For our machine we are going to use movement in three different axis. For the X and y  axis movement we are going to use belts. For the z movement we are going to use an worm gear.

The decision was made in the weight, the dificulty of assembling together and the Speedy of the movement needed in each axis. The X and y axis are Light, we need a medium Speed movement. So we chose the belts. The Z axis have more weight to hold. The machine won’t need mucho f a movement in the Z axis so we decided to use a worm screw.

Our work zone will hold this measurements:

The measurements for the mechanisms in each axis are as listed:

• The Z axis will use a worm gear measuring 150mm long.

• The X axis will use a Belt and will measure 300 mm long.

• The Y axis will use a Belt and measure 450 mm long.

The worm gear we are going to use is a single threaded. The pass is 1mm, so the advance is also 1mm because is single threaded.

The advance measurements for the X and y axis Belt will be the same.

That was the design plan. But then we found some old structure abandonned in our Fablab. The structure was made of aluminum T profiles. Which is a sturdy way to support a machine. We understand that these profiles are not good for prototyping because they are expensive but we found them without an use and we thought that was a good idea to recycle them, we reuse something and at the same time we create a much more sturdier machine.

Some of the modifications we made to the structure were the heigh in which the tool was ubicated. In the original structure was too low.. We needed at least 23 cm iso we can put the needle in the correct angle. In order to correct that detail we scavenged another larger T profile and replace the middle vertical bars. The we posioned the tool with x axis on top of the new T profiles. The scavenged T profile was cut with a metal blade.

One of the changes made to the original idea of the tufting machine, was to change the power band to move the X axis to another worm gear. We know that the worm gear provides an slower movement, but we anticipated that our tool may be too heavy and the power band wouldn't be able to move it, so we changed it to a worm gear, slower but supports more weight.

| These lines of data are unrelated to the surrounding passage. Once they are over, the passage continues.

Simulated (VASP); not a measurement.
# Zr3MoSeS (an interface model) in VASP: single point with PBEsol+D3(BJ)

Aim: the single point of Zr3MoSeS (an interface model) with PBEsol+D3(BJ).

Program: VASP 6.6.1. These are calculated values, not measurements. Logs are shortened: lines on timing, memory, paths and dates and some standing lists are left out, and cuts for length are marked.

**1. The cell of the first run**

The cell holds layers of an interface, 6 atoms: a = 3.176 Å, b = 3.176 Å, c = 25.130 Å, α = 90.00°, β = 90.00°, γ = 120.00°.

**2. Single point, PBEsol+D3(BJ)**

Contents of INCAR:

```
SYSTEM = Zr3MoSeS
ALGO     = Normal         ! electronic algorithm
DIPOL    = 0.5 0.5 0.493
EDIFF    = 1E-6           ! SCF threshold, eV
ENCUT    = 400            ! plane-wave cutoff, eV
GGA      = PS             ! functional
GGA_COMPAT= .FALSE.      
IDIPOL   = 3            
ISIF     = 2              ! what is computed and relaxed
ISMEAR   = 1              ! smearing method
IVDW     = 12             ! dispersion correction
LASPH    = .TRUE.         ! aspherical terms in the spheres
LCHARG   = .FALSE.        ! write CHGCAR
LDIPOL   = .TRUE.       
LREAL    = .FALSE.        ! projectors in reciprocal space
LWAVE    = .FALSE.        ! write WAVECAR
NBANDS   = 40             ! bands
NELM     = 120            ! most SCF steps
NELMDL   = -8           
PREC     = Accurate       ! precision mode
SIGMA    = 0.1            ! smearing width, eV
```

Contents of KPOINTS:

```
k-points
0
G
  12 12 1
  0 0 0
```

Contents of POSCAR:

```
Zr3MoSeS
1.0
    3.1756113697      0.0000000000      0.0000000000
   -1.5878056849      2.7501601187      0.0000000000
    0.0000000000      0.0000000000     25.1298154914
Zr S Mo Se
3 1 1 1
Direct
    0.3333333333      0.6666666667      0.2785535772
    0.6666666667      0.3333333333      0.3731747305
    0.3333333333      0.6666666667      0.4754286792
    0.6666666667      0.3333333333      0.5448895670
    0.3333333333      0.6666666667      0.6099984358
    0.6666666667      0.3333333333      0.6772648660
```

Other modification to the original structure was, obviously, the work zone. The work zone was a simple mdf square measuring 25 cm per side. We designed a frame to tense the fabric. The frame was composed by some L shape pieces that gives us the height. We stacked two pieces with a 5mm thickness to have a 10mm thicknes per side. then we put the main face of the frame which had some holes to put screws in them. We know that this is not the best way to tense and frame the fabric. The screws gives us good tension but the mounting and removal of the fabric is slow and complex. We are working in a second porotype for the frame with out screws and with a put and remove design.

The fabric must be really tense and it must have a large grid. This means that the space between every thread must be big. If the space is too small, the tufting needle will rip the fabric apart.

The unions for the aluminum T profules were 3D printed. The machine uses 3 different unions. One type of union to work as vertexes for the aluminum T profiles, as displayed in the picture. Other type to balance the tool and join it to the middle profile, this union holds together the x acis and the side bars of the structure. And the 3 type of union holds the y axis and the guide pipes of the y axis. All of these unions are 3D printed.

In the picture above we have the stepper motor and the worm that works as our y axis. In the original structure that we decided to recycle this axis was a little bit bended up. This bend cause that theis axis didn't work correctly and the movement got stucked. We traced back the problem and we found out that the union thaat holds the other extreme of the worm wasnt secure with screws, instead the original designer fixated it with double  side mountage tape. This cause that the union got a little bit hhigher than the motor. We secure the union with screws to solve that problem.

In the picture above we can see one member of our team. Securing the tool and x axis to the main structure.